Sat, 01 Apr 2000

SLA prepares for postpullout Lebanon

By Salim Yassine

MARJAYOUN, Lebanon (AFP): The South Lebanon Army (SLA) militia, which for more than 20 years has cooperated with Israel in the occupied border strip, is bracing itself to deal with the new situation it will face in July, when all Israeli troops are to be withdrawn.

It is announcing promotions, continuing to enroll new members, fortifying its positions and opening new military roads, in short, carrying on officially as if business will continue as usual.

"It is true that we abandoned some positions a few months after our withdrawal from the Jezzin area (last June), but we have established others and shall establish more before the summer. We shall do everything we have to in order to succeed in our mission," an SLA officer told AFP, asking not to be named.

"We are acting as if our army was to continue to exist until peace is restored," he added.

The SLA second in command, Col. Nabil Abu Rafeh, said earlier this month that the militia had taken up arms "to prevent foreigners from entering our land."

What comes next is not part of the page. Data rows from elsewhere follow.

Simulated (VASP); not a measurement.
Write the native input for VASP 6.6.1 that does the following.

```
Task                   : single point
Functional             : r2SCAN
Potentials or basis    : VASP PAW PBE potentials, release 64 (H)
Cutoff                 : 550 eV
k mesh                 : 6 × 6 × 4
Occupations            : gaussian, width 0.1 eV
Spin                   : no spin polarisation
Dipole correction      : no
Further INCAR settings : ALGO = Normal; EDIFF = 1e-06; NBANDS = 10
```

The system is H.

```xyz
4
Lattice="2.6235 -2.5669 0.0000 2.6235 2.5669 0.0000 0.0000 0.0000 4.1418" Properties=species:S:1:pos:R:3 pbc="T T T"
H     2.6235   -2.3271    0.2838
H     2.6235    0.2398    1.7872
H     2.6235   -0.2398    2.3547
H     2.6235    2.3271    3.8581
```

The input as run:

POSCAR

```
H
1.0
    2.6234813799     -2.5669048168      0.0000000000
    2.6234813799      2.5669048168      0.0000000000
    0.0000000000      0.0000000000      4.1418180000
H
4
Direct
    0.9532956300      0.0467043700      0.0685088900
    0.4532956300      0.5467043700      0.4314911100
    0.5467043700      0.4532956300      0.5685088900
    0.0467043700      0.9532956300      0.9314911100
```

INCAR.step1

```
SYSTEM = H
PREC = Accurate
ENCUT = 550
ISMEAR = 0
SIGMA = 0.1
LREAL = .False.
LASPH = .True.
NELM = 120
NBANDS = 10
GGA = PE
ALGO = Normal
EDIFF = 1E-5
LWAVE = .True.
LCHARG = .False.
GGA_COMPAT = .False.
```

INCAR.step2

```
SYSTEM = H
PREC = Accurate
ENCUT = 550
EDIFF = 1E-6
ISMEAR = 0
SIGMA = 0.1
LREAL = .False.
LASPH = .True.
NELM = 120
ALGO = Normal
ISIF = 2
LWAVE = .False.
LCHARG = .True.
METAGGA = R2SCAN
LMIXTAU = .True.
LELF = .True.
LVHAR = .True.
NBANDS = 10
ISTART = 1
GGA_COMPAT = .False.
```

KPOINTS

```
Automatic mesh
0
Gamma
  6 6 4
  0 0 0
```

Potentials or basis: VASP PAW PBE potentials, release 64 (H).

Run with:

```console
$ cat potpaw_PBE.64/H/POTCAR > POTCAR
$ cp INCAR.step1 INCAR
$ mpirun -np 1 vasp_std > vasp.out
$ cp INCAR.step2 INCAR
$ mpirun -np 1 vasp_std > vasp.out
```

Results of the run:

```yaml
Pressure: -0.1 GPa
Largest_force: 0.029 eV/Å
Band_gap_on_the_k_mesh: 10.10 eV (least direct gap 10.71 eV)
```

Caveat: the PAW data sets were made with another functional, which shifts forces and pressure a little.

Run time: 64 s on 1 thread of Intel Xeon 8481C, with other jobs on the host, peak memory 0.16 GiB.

Some of the SLA's redoubts have now got the same defenses that Israeli positions have recently introduced -- protective netting and concrete blocks to intercept the wire-guided missiles that the Shiite Muslim Hezbollah guerrillas, who spearhead attacks against them, now possess.

The road linking the SLA's most exposed positions in the central sector of the border zone, Aaramta and Rihan, has been altered to pass just below them, in order to make it more difficult for Hezbollah commandos to set bombs.

The SLA's determination to behave as if nothing was about to change looks like an elementary morale-boosting exercise to reassure its 2,600 members and the civilians who work with it, whose future is anything but certain.

But it has failed to convince them all.

"We are the pariahs of the settlement, rejected both by Israel, which doesn't want us, and by the Lebanese government which regards us as traitors," said a civilian who gave his name as Georges.

He has already been sentenced in absentia to seven years in jail by a Beirut court for, he said, having served three years in the SLA.

The Beirut government insists that all SLA members and other residents of the border zone accused of "collaboration with the enemy" will be prosecuted, and although the Israeli cabinet has promised to guarantee their safety, it has given no details.

Israel's Supreme Court March 6 turned down a request for political asylum submitted by three SLA members, only the day after the cabinet confirmed the July pullback date.

The message was driven home a few days later by Deputy Defence Minister Efraim Sneh.

"Bringing the members of the SLA and their families to Israel and transforming them into refugees is no solution either for those who come here or for those who stay in Lebanon," said Sneh, who is a key confidant of Prime Minister Ehud Barak.

"A lot of families are frightened and want to emigrate, and their fears rub off on their children," said a teacher of French at the Sacred Heart Convent School in Marjayoun, attended by about 1,000 pupils from all over the occupied zone.

"When I ask them to make sentences using the conditional, I get examples like 'If Daddy went to Beirut, he would be sent to prison,' while others say there is no point in studying because by July they will be living with relatives in Canada," she said.

The Israeli daily Yediot Aharonot on Thursday published details of a plan worked out by the defence ministry to offer asylum to SLA men and their families, which looks to house them in the northern coastal town of Nahariyya, in kibbutzim -- farming collectives -- in Upper Galilee, and in Israeli Druze villages.